I think developers need to realize that having more successful business model and opening up a larger pool of potential audience is key to the survival of the industry as a whole. It doesn’t take a PhD to know that the traditional space is very saturated. Developers, designers, and testers are overworked on a constant basis. Studios are constantly at publishers’ mercy and there is little stability in most projects. I’m sure most of you developers out there have been through at least one project that did not get shipped for one reason or another.
But now, if developers have a way to quickly get into market with very strong monetization potential, they can free themselves from the big guys because they no longer need large capital to reach positive cash flow. The F2P model and untapped group of new gamers (the stay-home moms, the office secretaries) combine to give the game industry a new life line. It’s no wonder that many big names in the industry have been moving over to the new fertile ground over the years – John Pleasants (ex EA COO), Mark Skagg (Red Alert), and recently John Romero (Doom, Quake). Even Cid Meyer is working on a Facebook version of the Civilization, one of the most successful video game franchise of all time.

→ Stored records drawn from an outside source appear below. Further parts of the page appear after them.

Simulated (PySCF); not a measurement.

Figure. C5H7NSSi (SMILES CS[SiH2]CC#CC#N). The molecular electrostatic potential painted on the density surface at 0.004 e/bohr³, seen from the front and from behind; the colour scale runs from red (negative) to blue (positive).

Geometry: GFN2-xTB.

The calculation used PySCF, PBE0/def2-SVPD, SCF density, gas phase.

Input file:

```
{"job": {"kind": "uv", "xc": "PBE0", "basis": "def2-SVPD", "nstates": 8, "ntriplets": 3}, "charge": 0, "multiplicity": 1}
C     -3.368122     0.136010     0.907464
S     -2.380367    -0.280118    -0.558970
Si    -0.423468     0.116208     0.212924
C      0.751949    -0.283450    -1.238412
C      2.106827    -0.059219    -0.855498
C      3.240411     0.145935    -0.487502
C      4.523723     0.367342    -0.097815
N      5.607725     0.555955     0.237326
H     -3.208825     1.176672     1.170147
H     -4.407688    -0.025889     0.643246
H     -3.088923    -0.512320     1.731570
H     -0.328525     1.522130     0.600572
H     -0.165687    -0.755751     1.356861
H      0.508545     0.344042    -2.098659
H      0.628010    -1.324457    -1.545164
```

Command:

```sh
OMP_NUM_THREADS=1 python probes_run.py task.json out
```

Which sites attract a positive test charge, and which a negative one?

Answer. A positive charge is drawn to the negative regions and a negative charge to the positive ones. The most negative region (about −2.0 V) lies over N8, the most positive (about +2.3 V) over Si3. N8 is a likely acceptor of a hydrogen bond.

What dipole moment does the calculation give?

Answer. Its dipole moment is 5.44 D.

This year, the developers seem to have changed their attitudes a bit towards social gaming. Maybe it’s due to the fact that well known guys from the traditional space are moving to social space. Maybe it’s the fact that social games have been sustaining their success for yet another year. Or quite possibly, it’s simply due to the fact social game studios are the ones giving jobs to traditional space developers/designers who were laid off from abandoned projects and closed down studios in this past year. But I’m glad that developer community is finally starting to tolerate – although far from embracing – this distant relative that just arrived at the family dinner table.
Maybe now the community can focus on taking the lessons learned thus far from the pioneers and inject a dose of ingenuity to create a slew of fun, truly social, and financially viable games. We are all on the same team guys!